Marriage costs you $50k up front, but your spouse is worth $50k at the game’s end. Kids cost $50k a pop, but pets, mysteriously, cost nothing. A scientist makes a salary of $80k, but a chef, $70k. A cottage costs $120k, but an eco lodge runs you $200K.
At the marriage juncture, Ada has already purchased a beach bungalow ($120k) and a ski chalet ($150k), so she doesn’t have much money left, as she considers the cost of a spouse. She looks at me and Jacob as she weighs the decision:
“Soooo,” she says, “would you say there is anything actually good about being married?”
We tell her this is a decision she needs to make on her own. In the end, after much deliberation, she opts for a spouse because she would “like the company” and “he’ll be worth $50,000 at the end.”
Social status
We are walking to the neighborhood library to return three extremely overdue books.
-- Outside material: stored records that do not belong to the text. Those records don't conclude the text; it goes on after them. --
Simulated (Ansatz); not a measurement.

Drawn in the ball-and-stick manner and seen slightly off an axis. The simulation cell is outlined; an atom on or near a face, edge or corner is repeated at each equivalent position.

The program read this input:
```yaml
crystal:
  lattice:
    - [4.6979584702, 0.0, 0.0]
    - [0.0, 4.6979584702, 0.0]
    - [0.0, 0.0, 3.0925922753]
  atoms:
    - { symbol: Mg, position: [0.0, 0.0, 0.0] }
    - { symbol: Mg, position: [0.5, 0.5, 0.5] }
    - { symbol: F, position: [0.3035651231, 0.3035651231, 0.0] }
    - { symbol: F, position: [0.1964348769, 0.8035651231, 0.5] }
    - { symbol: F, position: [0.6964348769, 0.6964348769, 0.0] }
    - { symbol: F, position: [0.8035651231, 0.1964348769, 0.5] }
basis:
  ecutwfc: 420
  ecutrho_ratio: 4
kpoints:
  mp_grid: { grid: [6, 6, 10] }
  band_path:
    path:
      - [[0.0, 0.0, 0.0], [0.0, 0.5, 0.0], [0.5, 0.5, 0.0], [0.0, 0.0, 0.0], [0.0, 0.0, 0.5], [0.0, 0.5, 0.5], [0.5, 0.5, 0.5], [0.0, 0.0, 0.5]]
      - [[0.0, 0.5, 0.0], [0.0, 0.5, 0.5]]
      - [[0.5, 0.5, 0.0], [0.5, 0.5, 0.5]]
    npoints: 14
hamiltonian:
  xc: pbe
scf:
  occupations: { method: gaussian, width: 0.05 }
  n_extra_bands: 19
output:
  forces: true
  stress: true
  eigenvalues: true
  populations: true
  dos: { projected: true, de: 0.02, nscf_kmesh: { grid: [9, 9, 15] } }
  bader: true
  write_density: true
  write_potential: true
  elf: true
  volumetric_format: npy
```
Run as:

After a few minutes of uncharacteristic silence, Julian asks,“How high is my social status on a scale of 1 to 1000?”
I tell him I have no idea how to answer this question.
He considers this, and says: “I think it’s about a 600 but it’ll be higher once I have telekinesis.”
Ada confirms, without missing a beat, that with telekinesis it would be at least 800.
Friendship bracelet
I find a large gallon-sized bag of multi-colored embroidery floss in the closet and Ada decides she wants to make a friendship bracelet with a chevron pattern. Her bracelet is 8 strings wide, and overzealously colored like a pride flag.
Julian decides, after watching Ada, that he too, would like to make a friendship bracelet. He chooses the colors of a flame, going from black to multiple shades of red to orange to yellow. It’s hard to keep the colors organized because of their similarity.
In the end, his bracelet is 14 strings wide, making it substantially broader than Ada’s. She doesn’t like that I am helping him get the pattern started, despite her speed, dexterity, and her own quick progress. She makes her displeasure known, and that night, one of his red strings is cut short, lopped off by 10.5 inches, as her investigative report later documents.
The next morning she is appalled that someone has sabotaged Julian’s bracelet. Who would do it? Who could be so cruel? She creates a document of record, taping the missing string to the paper, listing out potential suspects and alibis. Through a process of elimination, and persuasive reasoning, she convinces Julian that it was either his friend Caleb, who’d come over the day previously to play Minecraft, or Jacob.
Julian agrees with this conclusion because of how thoughtfully she has led the investigation.
Activity Book
We get a kids’ magazine in the mail that sits on the dining table for three weeks, to everyone’s disinterest. On Sunday morning, Julian flips it over and sees a word search on the back. He asks Ada if he can do it, and now aware that it exists, she, of course, says no.
Instead he flips to another page and surreptitiously does a page with mad libs. Two thirds of the way through, because he is laughing to himself, Ada realizes he is doing the mad libs, and, peeved that he has de-virginized the magazine with a pen, announces that this gives her the right to the word search.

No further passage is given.